These vegan and gluten free hazelnut tahini brownies are nutty, rich and studded with dark chocolate chunks! Topped with extra hazelnuts for crunch and a sprinkle of flaky salt for good measure. You won’t be able to stop at just one!
We’re giving these hazelnut tahini brownies a quick update! After originally publishing them a few years ago, they’ve been a huge hit so we decided to refresh the photos and post a bit.
Who doesn’t love a fudgy, moist brownie? There’s nothing quite like the smell of brownies baking (it beats out cookies, in my opinion!). And brownie batter is just as addictive as cookie dough. Agreed?
These brownies got an upgrade with the addition of nutty, creamy tahini and crunchy hazelnuts. Originally we planned on doing a tahini swirl, but we just love the way the tahini marries with the chocolate when mixed directly in.
Crunchy hazelnuts get nice & toasty and extra dark chocolate chunks really up the fudge factor. They’re finished with a sprinkle of flaky salt, because why not?
The best part? They’re both vegan and gluten free, so perfect for just about any dietary needs!
Easy Tahini Brownies
One of the best parts about making brownies? Easy cleanup! Much easier than cookies. No bulky stand mixer needed – just a whisk, spatula and two bowls.
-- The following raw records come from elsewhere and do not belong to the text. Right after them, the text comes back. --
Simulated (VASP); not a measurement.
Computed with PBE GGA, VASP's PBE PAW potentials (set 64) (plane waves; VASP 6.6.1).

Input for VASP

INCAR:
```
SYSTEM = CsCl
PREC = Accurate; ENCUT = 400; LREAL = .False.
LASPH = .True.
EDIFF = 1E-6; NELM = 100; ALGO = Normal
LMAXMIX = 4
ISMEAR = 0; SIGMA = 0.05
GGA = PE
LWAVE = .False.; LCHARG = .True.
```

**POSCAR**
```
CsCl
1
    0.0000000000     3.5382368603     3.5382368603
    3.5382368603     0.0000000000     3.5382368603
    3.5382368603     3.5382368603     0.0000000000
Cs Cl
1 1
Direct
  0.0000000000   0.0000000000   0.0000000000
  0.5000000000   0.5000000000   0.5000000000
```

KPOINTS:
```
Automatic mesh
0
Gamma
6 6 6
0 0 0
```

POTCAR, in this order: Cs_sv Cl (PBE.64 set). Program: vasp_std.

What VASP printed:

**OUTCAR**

Vegan and gluten free brownie Ingredients
- Tahini: Opt for a creamy, pourable tahini. My favorite brands are either Soom or the Whole Foods brand. They’re both easy to mix and super creamy, so they incorporate well into these brownies!
- Coconut sugar: to keep these brownies refined sugar free (other than the chocolate), we used coconut sugar and maple syrup. I love the caramel-y taste of coconut sugar, too!
- Maple syrup: always use pure maple syrup! Definitely not pancake syrup, which is basically corn syrup. Read more about choosing maple syrup here.
- Coconut oil: melt the coconut oil before adding to this recipe. To do so, simply heat in the microwave for 30-45 seconds!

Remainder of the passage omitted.